After that the 7 letters of “Scholar” needed to be placed in their starting positions for a game of chess. For neatness, I also put “Black“ and “White” in my grid symmetrically at this point, which left the rest of the grid creation to complete. On this occasion, there were not that many spaces to address.

I felt that the clue construction needed three things – a hint at the theme, an instruction to erase the centre of the completed grid and of course the notation for the chess moves. I do like the challenge of missing letters in clues as the end results can be quite satisfying if you produce an elegant surface to the clues.

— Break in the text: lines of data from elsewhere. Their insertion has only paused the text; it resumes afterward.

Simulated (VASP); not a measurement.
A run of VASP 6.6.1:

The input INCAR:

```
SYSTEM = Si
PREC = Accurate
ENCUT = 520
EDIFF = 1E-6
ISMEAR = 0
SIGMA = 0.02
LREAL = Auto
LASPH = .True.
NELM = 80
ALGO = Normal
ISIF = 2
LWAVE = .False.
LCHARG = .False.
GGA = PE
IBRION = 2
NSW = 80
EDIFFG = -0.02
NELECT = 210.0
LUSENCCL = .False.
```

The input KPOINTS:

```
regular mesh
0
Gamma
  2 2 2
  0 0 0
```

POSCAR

Achieving the notation was the most challenging part, not least because the symbol “x” would always appear in chess notation to signify the taking of the piece. After many efforts to include this, I decided to use the removal of the final letter “r” from the board to signify the taking of the piece and to a position where it completed a real word in the corner of the grid. I hope it was obvious to solvers with a basic knowledge of chess that this was what they should do. I reasoned that it was a crossword and not pure chess puzzle at the end of the day!

As I am originally from the Rugby area, the choice of “ Harry East” for the title was a nod to one of my local writers and fitted the theme nicely to round the whole thing off.

Finally, I also hope everyone enjoyed the unravelling of the clues and endgame (as I am just about to attempt with today’s puzzle!).